Summary
A collection of Andrew Koenig’s “Much Ado About Nothing” topics on Drdobbs.
Pointer Arithmetic: A Major (Dis)advantage of C and C++
The gist: referencing an array by indexes and by pointers are equivalent in C, but when using pointer reference, it hard to check array bounds. That’s why we use off-the-end indexing. because an off-the-end index can ensure the correctness when translating the same code from indexing to pointer or vice versa.
Much Ado About Nothing: Why Off-The-End Pointers Are Necessary
The gist: we usually prefer to design things in a symmetric way, like iterate an array forward and backward, but without the off-the-end pointer, it needs a special process, and the code is ugly. it is especially useful in handing an empty array while processing each of the element in the array.
Still More Ado About Nothing: How Off-The-End Pointers Should Behave
The gist: there is no need to have the second off-the-end pointer because they are not adding additional advantages.
If Off-The-End Pointers Are Useful, Why Not Off-The-Beginning Pointers?
The gist: it simply doesn’t make things cleaner, but messier.
Off-The-End Pointers And While Statements
The gist: the asymmetric feature of off-the-end pointer complies with the while statement in that the condition is false after the loop terminate.
Using while statements changes one’s perspective subtly from using for or DO statements, because when we write a while statement, instead of stating the last value that a variable should have within a loop, we state explicitly a condition that we expect to be false after the loop finishes.

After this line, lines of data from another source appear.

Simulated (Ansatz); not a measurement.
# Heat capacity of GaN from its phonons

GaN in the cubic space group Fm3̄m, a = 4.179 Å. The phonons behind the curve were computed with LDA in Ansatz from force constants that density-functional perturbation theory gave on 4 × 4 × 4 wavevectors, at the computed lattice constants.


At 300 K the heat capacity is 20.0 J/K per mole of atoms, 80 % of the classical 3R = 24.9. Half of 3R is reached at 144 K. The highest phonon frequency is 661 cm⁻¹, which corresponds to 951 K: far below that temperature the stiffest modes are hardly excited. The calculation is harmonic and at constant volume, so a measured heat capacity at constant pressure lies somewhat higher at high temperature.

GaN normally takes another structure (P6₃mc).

In other words, using off-the-end pointers is a natural outgrowth of shifting from ranges defined explicitly by their first and last elements to ranges defined by while statements. In such statements, the loop ends when the condition is false for the first time, not when it is true for the last time. As a result, there is a natural asymmetry about using while statements that maps into an asymmetry in the values that those while statements manipulate.